This was the approach Douglas Englebart took in the lead up to the Mother of All Demos (MOAD) and it's unfortunate people have forgotten that bit of history.
There is so much that can be done to improve the lives of people if we simply focus on how to optimize a variety of things that have to happen every day. This doesn't mean we should forsake longer-term goals like fully autonomous vehicles or other things, but it does mean that some of those who are most capable of making a very real and significant impact in the lives of thousands of people are forsaking that opportunity.
There is also often the argument that such near-term thinking will lead us to a local optimum in terms of technology advancement, but I don't see that there has been significant evidence to support that claim. After all, Englebart's demo of version control and collaborative editing (among other things) was over 50 years ago and that didn't seem to stall technological progress.

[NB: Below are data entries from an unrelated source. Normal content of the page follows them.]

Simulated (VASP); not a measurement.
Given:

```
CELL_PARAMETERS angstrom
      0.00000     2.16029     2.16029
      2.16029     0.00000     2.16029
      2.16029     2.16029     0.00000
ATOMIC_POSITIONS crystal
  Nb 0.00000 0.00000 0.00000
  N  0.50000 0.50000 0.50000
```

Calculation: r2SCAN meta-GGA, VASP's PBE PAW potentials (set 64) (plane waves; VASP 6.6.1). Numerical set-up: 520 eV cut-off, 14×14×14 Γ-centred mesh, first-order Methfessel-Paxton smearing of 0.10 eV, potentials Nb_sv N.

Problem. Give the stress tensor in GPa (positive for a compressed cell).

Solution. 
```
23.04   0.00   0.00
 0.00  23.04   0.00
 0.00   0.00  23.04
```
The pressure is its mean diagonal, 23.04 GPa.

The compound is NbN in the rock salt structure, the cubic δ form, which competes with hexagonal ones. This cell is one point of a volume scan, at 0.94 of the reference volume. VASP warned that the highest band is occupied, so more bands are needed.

Who’s we? I can throw machine learning at practical real world problems right now.
Augmenting human intelligence? I’m not aware of any work in this area.
Speaker also argues that we should focus on leveraging ML-human collaboration to surpass human performance, instead of falling into a "robots will replace us" narrative
I didn't watch the full video, so I am only responding to your summary. These kinds of sentiments, where technologists profess that technology will always make everything OK, while not at all addressing how our current economic system will fail large swaths of our society if automation comes to fruition (beyond "new jobs will come up!" or "ignore the luddites!") strikes me entirely as a "Let them eat cake" attitude.
Here's a thought experiment: What would happen if, by the end of 2019, true, 100% self-driving cars became a reality. I know this is not going to happen, but it no longer seems a far-fetched fantasy. In the US, driving is the number one job for the majority of states. What are all of these people supposed to do, become self-driving car programmers?
I am a big believer in technology but I am very worried for the future of society.
In the "let them eat cake" scenario, those people will have plenty of free time to stage a revolution and take their piece of the cake by force. Below the threshold of civil war, you get a Wild West where armed bandits hold up trains of self-driving trucks and loot them, creating a thriving job market for security guards protecting the trucks.
Of course both of those scenarios are highly undesirable, so it's more likely that some kind of tax will be introduced to take automating jobs from extremely profitable to barely profitable, with the proceeds used to pay for unemployment benefits and retraining for the displaced workers. (With the amount of retraining depending on how many other jobs haven't been automated yet.)
That said, some people are going to see their standard of living decrease without any way to escape. Such people have existed since forever, and they usually end up homeless if not dead. Automation doesn't create any new problems in that regard, it just makes them large enough that they can no longer be ignored easily.
I can only imagine what you’d write at the time when first cars came to be or combustion engine ...
Your position is evidence for the power of propaganda.